Britain, I believe, had the best of all possible deals with the European Union, being a member of the common market without belonging to the euro and having secured a number of other opt-outs from EU rules. And yet that was not enough to stop the United Kingdom’s electorate from voting to leave. Why?
The answer could be seen in opinion polls in the months leading up to the “Brexit” referendum. The European migration crisis and the Brexit debate fed on each other. The “Leave” campaign exploited the deteriorating refugee situation – symbolized by frightening images of thousands of asylum-seekers concentrating in Calais, desperate to enter Britain by any means necessary – to stoke fear of “uncontrolled” immigration from other EU member states. And the European authorities delayed important decisions on refugee policy in order to avoid a negative effect on the British referendum vote, thereby perpetuating scenes of chaos like the one in Calais.
German Chancellor Angela Merkel’s decision to open her country’s doors wide to refugees was an inspiring gesture, but it was not properly thought out, because it ignored the pull factor. A sudden influx of asylum-seekers disrupted people in their everyday lives across the EU.
The lack of adequate controls, moreover, created panic, affecting everyone: the local population, the authorities in charge of public safety, and the refugees themselves. It has also paved the way for the rapid rise of xenophobic anti-European parties – such as the UK Independence Party, which spearheaded the Leave campaign – as national governments and European institutions seem incapable of handling the crisis.
Now the catastrophic scenario that many feared has materialized, making the disintegration of the EU practically irreversible. Britain eventually may or may not be relatively better off than other countries by leaving the EU, but its economy and people stand to suffer significantly in the short to medium term. The pound plunged to its lowest level in more than three decades immediately after the vote, and financial markets worldwide are likely to remain in turmoil as the long, complicated process of political and economic divorce from the EU is negotiated. The consequences for the real economy will be comparable only to the financial crisis of 2007-2008.

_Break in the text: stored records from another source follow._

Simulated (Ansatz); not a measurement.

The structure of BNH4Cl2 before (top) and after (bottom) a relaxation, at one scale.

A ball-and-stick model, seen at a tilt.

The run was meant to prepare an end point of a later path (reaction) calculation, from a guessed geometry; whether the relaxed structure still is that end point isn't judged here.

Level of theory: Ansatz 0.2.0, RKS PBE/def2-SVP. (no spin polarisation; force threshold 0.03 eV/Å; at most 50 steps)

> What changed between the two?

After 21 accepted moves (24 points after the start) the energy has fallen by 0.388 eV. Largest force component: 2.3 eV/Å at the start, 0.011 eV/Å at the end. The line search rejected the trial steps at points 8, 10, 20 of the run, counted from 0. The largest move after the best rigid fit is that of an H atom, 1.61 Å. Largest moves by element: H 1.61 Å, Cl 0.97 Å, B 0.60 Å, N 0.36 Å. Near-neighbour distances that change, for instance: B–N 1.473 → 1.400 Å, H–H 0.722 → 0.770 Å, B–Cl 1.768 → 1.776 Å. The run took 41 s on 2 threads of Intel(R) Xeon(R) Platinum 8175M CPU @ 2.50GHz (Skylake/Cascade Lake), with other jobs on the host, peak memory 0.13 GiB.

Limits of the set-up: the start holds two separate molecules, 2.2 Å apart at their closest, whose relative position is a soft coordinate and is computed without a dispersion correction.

That process is sure to be fraught with further uncertainty and political risk, because what is at stake was never only some real or imaginary advantage for Britain, but the very survival of the European project. Brexit will open the floodgates for other anti-European forces within the Union. Indeed, no sooner was the referendum’s outcome announced than France’s National Front issued a call for “Frexit,” while Dutch populist Geert Wilders promoted “Nexit.”
Moreover, the UK itself may not survive. Scotland, which voted overwhelmingly to remain in the EU, can be expected to make another attempt to gain its independence, and some officials in Northern Ireland, where voters also backed Remain, have already called for unification with the Republic of Ireland.
The EU’s response to Brexit could well prove to be another pitfall. European leaders, eager to deter other member states from following suit, may be in no mood to offer the UK terms – particularly concerning access to Europe’s single market – that would soften the pain of leaving. With the EU accounting for half of British trade turnover, the impact on exporters could be devastating (despite a more competitive exchange rate). And, with financial institutions relocating their operations and staff to eurozone hubs in the coming years, the City of London (and London’s housing market) will not be spared the pain.
But the implications for Europe could be far worse. Tensions among member states have reached a breaking point, not only over refugees, but also as a result of exceptional strains between creditor and debtor countries within the eurozone. At the same time, weakened leaders in France and Germany are now squarely focused on domestic problems. In Italy, a 10% fall in the stock market following the Brexit vote clearly signals the country’s vulnerability to a full-blown banking crisis – which could well bring the populist Five Star Movement, which has just won the mayoralty in Rome, to power as early as next year.
None of this bodes well for a serious program of eurozone reform, which would have to include a genuine banking union, a limited fiscal union, and much stronger mechanisms of democratic accountability. And time is not on Europe’s side, as external pressures from the likes of Turkey and Russia – both of which are exploiting the discord to their advantage – compound Europe’s internal political strife.